What happens now?!

It's one of my favorite lines in the movie Interstellar.

It's also in the movie Contact. Probably not a coincidence.

Both movies are about deep space. The main characters are brave beings going to the limits of what is "known" and beyond, into the great abyss of the dark, cold Unknown.

Basically, life. On a day-to-day basis, right?

Or maybe not? Maybe you experience life more like the movie Groundhog Day, where the main character repeats the same day over and over. Same food. Same routine. Same, same, same. You might think you find a lot of comfort in that life. You think familiar equals safe. 

A lot of people live like this.

I've coached hundreds of people in the past eight years. Even a casual conversation with me often turns into people confessing things. Things get revealed. I've learned to listen really well. And here's what I hear: a lot of complaining. A lot of frustration. A lot of what ifs. A lot of someday. A lot of soon. A lot of when things are different. A lot of dwelling in the past. A lot of fear of the future.

What's behind all that? Fear. Fear of failure. Fear of rejection. Fear of looking bad. Fear of criticism. Fear of these and other things. You know this. I'm not writing words you haven't read before.

So if you know what to do, what are you waiting for? What keeps you perched on that edge, teetering there? Or what keeps you miles away from it, tucked away in the supposed comfort that feels more like suffocation each day?

I recently came up against this myself. I pushed myself to a new edge. When I looked around for help, trying to ask people what to do and how, I found myself alone. Not because people don't care but because they do not know. No one does. And even if they did, I probably wouldn't listen. I'm stubborn that way.

So, after struggling and suffering for a week or so, I made a choice. I made up an answer. I just made it up. And then I acted on it. And I got results. That felt so good, I did it again when I was faced with another edge days later. I MADE THAT SHIT UP and decided I would be ok with whatever happened.

Those two decisions: to choose to act and accept whatever happens, will really help you get over a block. It will help you feel the fear and jump anyway. 

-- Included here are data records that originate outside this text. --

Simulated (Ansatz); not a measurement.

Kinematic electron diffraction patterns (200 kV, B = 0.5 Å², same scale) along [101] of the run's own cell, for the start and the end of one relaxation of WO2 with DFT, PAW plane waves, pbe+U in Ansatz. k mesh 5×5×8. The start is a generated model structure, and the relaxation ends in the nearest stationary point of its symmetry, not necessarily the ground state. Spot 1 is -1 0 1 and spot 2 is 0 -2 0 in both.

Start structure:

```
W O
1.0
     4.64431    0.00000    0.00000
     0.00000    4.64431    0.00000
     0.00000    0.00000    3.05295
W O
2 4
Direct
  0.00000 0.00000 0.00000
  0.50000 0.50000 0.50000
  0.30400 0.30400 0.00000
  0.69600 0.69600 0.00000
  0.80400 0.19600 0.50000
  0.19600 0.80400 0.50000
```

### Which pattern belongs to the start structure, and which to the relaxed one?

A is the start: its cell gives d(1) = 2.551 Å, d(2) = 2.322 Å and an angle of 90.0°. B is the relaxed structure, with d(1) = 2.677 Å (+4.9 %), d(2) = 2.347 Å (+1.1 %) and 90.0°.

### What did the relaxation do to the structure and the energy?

Just decide it really doesn't matter what happens because staying stuck and the same will eventually stop working and you're screwed anyway. Like when you were a kid and you played hide-and-seek and the person who was "it" didn't find you because you hid so well. But then no one could find you and they went off somewhere and you came out and everyone was gone. 

You might as well put yourself out there. Risk. Try. 

And as you do it, as you leap without a net, feel in every fiber of your being the total and complete exhilaration and freedom as you ask the question, "what happens now?!"